Ensuring Celo's Survival - Avoiding a death spiral - Request for Ideas

My thoughts after the Mento call on Discord today 5-25.

  • I really like the idea of moving toward an external stable coin backing target of over 100%.

  • Given the ‘active management’ required by the real people involved in the multi-sig needed to manage Celo’s Reserve, it seems prudent that a management range for that ‘bucket of value’ be set over 100%. I’m going to suggest that range be something akin to: a minimum of 105% and a maximum of 115% of the value of all outstanding Celo Stable coins.

  • In the short term, until an on chain circuit breaker can be implemented, I do think that a ‘governance instruction’ should be crafted that instructs all the appropriate responsible persons to act as a ‘circuit breaker’ and monitor the status of the reserve the ensure that the non-Celo based assets (BTC, ETH, Dai, …) do not fall below 150% of the value of all the outstanding Celo Stable coins in circulation. At that point the reserve should be ‘locked’ and held for the sole purposes making Celo stable coin holders ‘whole’. The reason for choosing 150% is to ensure there is money available to cover all the overhead costs involved in getting the stable coin holders paid in full.
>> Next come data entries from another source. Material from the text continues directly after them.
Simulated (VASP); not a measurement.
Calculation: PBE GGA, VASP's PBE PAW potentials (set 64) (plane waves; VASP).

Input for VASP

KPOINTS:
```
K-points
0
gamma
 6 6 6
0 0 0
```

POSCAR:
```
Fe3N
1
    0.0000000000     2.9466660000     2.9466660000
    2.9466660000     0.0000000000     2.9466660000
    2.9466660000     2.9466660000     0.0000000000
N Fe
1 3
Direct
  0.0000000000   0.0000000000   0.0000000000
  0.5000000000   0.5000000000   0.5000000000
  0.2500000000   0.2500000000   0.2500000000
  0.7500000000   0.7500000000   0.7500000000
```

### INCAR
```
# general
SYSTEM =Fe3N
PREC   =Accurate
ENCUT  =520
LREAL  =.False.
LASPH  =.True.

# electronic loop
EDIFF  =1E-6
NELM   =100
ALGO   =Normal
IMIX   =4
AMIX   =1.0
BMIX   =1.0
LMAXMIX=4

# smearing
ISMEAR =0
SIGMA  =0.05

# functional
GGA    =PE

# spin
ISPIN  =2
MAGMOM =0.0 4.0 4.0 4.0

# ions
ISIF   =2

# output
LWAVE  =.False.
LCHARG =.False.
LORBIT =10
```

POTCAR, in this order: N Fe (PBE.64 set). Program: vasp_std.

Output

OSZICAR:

  • As discussed I am suggesting that in all marketing and reporting about the status of the reserve that there be made a distinction between Celo and non-Celo assets so that a hard distinction can be made from the Terra/Luna reserve in that at Celo ‘outside’ assets alone can cover Celo’s obligation to the Celo stable coin holders.

  • While Dai IMO is a reasonable interim tool for maintaining the 1:1ish ratio, I think Celo’s reserve needs to work diligently toward holding a significant amount assets that are not correlated to the rise or fall of any crypto project and that are proportionally and directly correlated to the real world currencies of the countries where Celo offers stable coins.